Monday, July 20, 2009

Gender-Based Persecution And Asylum

A piece in the Washington Post discusses the problem of women who seek asylum in the United States on the basis gender-based persecution in their home countries:

Rody Alvarado Peña, a victim of brutal domestic violence in her native Guatemala, sought refuge in the United States in 1995. An immigration court judge granted her asylum the next year, but almost 14 years later Rody remains in limbo. She is working in a convent in California and hoping that the Obama administration will finally resolve her case and take steps to protect women who flee their countries to escape certain death from gender-based violence.

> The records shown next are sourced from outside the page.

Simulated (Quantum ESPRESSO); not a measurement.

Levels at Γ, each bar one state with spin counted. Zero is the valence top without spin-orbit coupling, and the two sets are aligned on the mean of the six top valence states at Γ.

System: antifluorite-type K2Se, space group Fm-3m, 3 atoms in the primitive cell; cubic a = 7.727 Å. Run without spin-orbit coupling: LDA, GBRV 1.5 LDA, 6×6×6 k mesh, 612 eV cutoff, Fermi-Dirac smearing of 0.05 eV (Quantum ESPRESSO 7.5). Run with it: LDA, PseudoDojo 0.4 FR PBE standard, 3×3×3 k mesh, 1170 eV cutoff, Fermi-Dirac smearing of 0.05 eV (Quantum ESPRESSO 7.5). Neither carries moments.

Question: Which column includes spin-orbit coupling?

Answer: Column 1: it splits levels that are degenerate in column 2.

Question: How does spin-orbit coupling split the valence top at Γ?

The administration recently sent a positive signal about these types of cases, but it needs to do much more. The plight of Alvarado Peña -- an indisputably peaceful woman at risk for deportation -- underscores both the dysfunction in our immigration system and the fact that our nation's promise of mercy and refuge is still applied erratically, even capriciously.

Nobody disputes the facts of this case. At age 16, Alvarado Peña married a career soldier. He raped and beat her with abandon, breaking mirrors over her head, causing a miscarriage by kicking her until she hemorrhaged and viciously beating her until she lost consciousness. With divorce impossible without her husband's consent, and no shelters or supports available, Alvarado Peña fled to the United States.

Initially, she was granted asylum, but because a dispute continues over whether gender-based persecution is a basis for asylum, the Immigration and Naturalization Service appealed the case. A few years later, the Board of Immigration Appeals, the nation's highest immigration court, denied her asylum. The judges did not dispute what had happened to Alvarado Peña, and they recognized her husband's violence as "deplorable." Still, they found no basis in law to grant Alvarado Peña asylum.

Read the whole article as they say. I'm skating on thin ice here (due to not knowing the field very well), but it's my impression that the problem is how persecution is defined. If it is by the government of a country then the law grants a reason for granting asylum. If it is something the home country of the woman just condones or tolerates in general (say, by having laws against wife-beating on the books but not enforcing them) then there is no basis for political asylum.

I may be wrong about this and welcome more information. And discussion, of course.